The Algerian man, who stabbed a policeman to death and planned poison attacks in Britain, was jailed yesterday for 17 years after being told by the judge that he was part of a terrorist operation to "destabilise society".
However, his eight co-defendants were cleared and a second conspiracy trial abandoned.
The defence solicitor Gareth Peirce, who represented three of those acquitted, said the cleared men, who have been held in Belmarsh prison for more than two years, were the victims of a "massive conspiracy tapestry woven by the prosecution".
Charles Clarke, the home secretary, expressed his satisfaction with the verdict. "What the case showed was that there are terrorist organisations which seek to challenge us in this country and challenge our basic freedom," he said.
He denied that the collapse of a second trial and the acquittal of eight of the nine accused was an embarrassment.
"We will obviously keep a very close eye on the eight men being freed today, and consider exactly what to do in the light of this decision," he said.
Tories
But David Davis, the shadow home secretary, said it demonstrated the flaws in Labour's immigration policy.

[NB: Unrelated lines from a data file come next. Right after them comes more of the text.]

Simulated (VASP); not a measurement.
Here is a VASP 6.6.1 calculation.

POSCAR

He said Bourgass should have been deported after his application for asylum was finally rejected in 2001.
"This officer was killed by someone who should have been deported when his asylum application failed.
"Unfortunately this failure was a direct consequence of the government's chaotic asylum policy and its porous borders.
But lawyers pointed out that he could not have been sent back to Algeria on the grounds that he could have faced torture or death there.